While the rapid appreciation of the Canadian dollar has hurt the country's agricultural sector, in the long run, global supply and demand conditions will have a greater impact on the sector's competitiveness.

The Canadian dollar has appreciated more than 30% against the U.S. dollar over the last six years, finally surpassing it in the second half of 2007. The strong loonie has led to lower domestic and export prices, and thus lower revenue for Canadian farmers.

Influence of the Greenback. Although Canada is the fourth-largest exporter of grain and oilseeds in the world (with the exception of wheat, particularly durum wheat), Canada is a price taker in the world grain markets and follows international prices closely. Since most agricultural commodities are traded in U.S. dollars, a strong Canadian dollar lowers prices.

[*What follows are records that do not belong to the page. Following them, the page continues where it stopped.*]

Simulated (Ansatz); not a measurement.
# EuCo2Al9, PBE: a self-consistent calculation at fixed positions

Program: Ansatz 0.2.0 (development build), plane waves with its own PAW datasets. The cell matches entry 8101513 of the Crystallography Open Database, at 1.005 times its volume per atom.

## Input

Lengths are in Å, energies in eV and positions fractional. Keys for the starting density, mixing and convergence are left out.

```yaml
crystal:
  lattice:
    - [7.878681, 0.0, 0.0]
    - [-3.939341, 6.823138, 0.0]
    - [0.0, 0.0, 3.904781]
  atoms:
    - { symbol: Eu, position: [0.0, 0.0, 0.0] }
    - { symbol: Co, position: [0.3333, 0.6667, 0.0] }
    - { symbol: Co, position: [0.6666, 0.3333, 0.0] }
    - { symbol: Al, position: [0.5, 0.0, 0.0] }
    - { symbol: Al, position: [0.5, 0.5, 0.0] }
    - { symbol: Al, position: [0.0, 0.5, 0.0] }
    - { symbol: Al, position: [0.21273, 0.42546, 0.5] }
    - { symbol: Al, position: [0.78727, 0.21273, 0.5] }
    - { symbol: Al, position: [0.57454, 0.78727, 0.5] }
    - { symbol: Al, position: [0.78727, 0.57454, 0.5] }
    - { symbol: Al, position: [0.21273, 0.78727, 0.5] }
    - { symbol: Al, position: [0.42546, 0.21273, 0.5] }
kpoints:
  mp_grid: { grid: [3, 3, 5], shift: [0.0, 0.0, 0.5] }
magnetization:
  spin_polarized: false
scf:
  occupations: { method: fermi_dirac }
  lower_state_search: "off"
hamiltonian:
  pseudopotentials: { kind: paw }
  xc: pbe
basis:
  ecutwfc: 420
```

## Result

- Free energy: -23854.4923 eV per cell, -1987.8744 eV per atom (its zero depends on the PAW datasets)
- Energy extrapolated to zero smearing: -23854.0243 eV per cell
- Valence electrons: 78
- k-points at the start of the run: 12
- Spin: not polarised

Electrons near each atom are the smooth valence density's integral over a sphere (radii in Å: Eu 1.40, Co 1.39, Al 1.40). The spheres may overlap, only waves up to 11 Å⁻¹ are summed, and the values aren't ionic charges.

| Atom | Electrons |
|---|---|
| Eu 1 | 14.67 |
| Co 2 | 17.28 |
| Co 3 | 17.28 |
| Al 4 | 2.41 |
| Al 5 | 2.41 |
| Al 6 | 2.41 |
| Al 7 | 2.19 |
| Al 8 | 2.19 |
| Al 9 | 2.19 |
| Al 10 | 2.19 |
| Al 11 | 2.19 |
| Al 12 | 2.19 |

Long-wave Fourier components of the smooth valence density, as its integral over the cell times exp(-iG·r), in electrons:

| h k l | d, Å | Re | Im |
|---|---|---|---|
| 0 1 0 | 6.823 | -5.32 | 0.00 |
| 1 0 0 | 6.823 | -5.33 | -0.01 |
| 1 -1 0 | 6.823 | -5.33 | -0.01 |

The United States is Canada's largest agricultural export market. Indeed, a majority of its agricultural commodities are sent south across the border, and domestic prices of most commodities are largely determined in the United States. Prices of major commodities, such as corn and soybeans, are based on Chicago Board of Trade futures prices, while Canadian wheat prices are based on futures contract with the Minneapolis Grain Exchange. Therefore, currency appreciation normally tends to lower domestic and export prices in terms of Canadian dollars. Over the past 12 months, the loonie has appreciated from US$0.83 to US$1.00. So, for example, if the Minneapolis futures wheat price averaged US$400/tonne (metric ton) over this period, the price received by Canadian farmers decreased from C$480 to C$400/tonne.

Impact on Canadian Imports. Imported inputs equal nearly 50% of the value of Canadian agricultural exports. A significant portion is imported from the United States, mainly machinery, fertilizer, and feed inputs. Currency appreciation normally has a positive impact on imports—they become cheaper. Because the purchase of most inputs for the 2007 crop year took place before the Canadian dollar attained its peak value in the latter half of last year, Canadian growers saw little cost advantage from the exchange rate move during 2007. In the case of capital input, such as equipment, any price advantage takes several years to be fully realized. Canadian imports from the United States have increased due to the exchange rate move; corn imports nearly doubled last year, much of it when the loonie peaked.

Impact on the Livestock Sector. Canada's livestock industry has been affected the most, with escalating input costs triggered by high commodity prices and the strong loonie. U.S. restrictions on beef imports remain a problem. The European Union's decision to subsidize pork exports and U.S. producers increasing their herd sizes last year put further pressure on prices. Future profitability is largely dependant on a significant decline in feed input costs and the exchange rate (both of which seem unlikely), as well as abundant global supplies. Currently, Global Insight expects a downtick in the value of the Canadian dollar, to around US$0.95 by the end of 2008.

Impact on the Grain and Oilseed Sector. Recent changes in commodity prices have a dominant role in determining farm sector performance. If there is a significant increase in a commodity's price, the price effect often overrides any exchange-rate effect and shields some of the negative impact from a stronger exchange rate. This is evident in the world grain and oilseed market, which witnessed a sharp increase in prices. Indeed, wheat and barley prices have more than doubled over the past two years. Similarly, other crops such as canola, mustard seeds, lentils and peas also benefited from higher commodity prices.

While the outlook for the livestock sector remains bleak, increased production of canola, wheat and some specialty crops represents profitable opportunities. Strong demand for grains and oilseeds should persist over the short term. As always, future commodity prices will depend on demand and supply conditions in the world's larger markets like the European Union and the United States, and increasingly China.

Competitiveness of Exports. On the export side, the competitiveness of Canadian exports will also depend largely on how the currencies of Canada's major competitors fare against the U.S. dollar. Canadian grain competes with the United States, the European Union, Australia, Argentina, Brazil, and the Black Sea countries. In recent years, with the exception of Argentina, the currencies of major exporters such as Australia, the European Union, and Brazil have appreciated against the U.S. dollar. Therefore, so long as global demand stays strong, Canada will remain competitive. The limiting constraint will be its ability to increase exports at the cost of maintaining domestic inventories. Canada will not be the only exporting country with a steady market for grain and oilseeds.

The past few years have witnessed tremendous growth in the world biofuel industry, with the demand for cereal grains far outpacing supply, resulting in high commodity prices. Therefore, the increased domestic demand for the grains and oilseeds needed for biofuel production will limit the product available for export. On the supply side, incidences of drought in Australia and below-normal yields in Canada and Western Europe have reduced the available supplies of grains and oilseeds. Indeed, more than exchange rates, global demand and supply conditions will determine the competitiveness of Canadian grain, livestock, and oilseeds.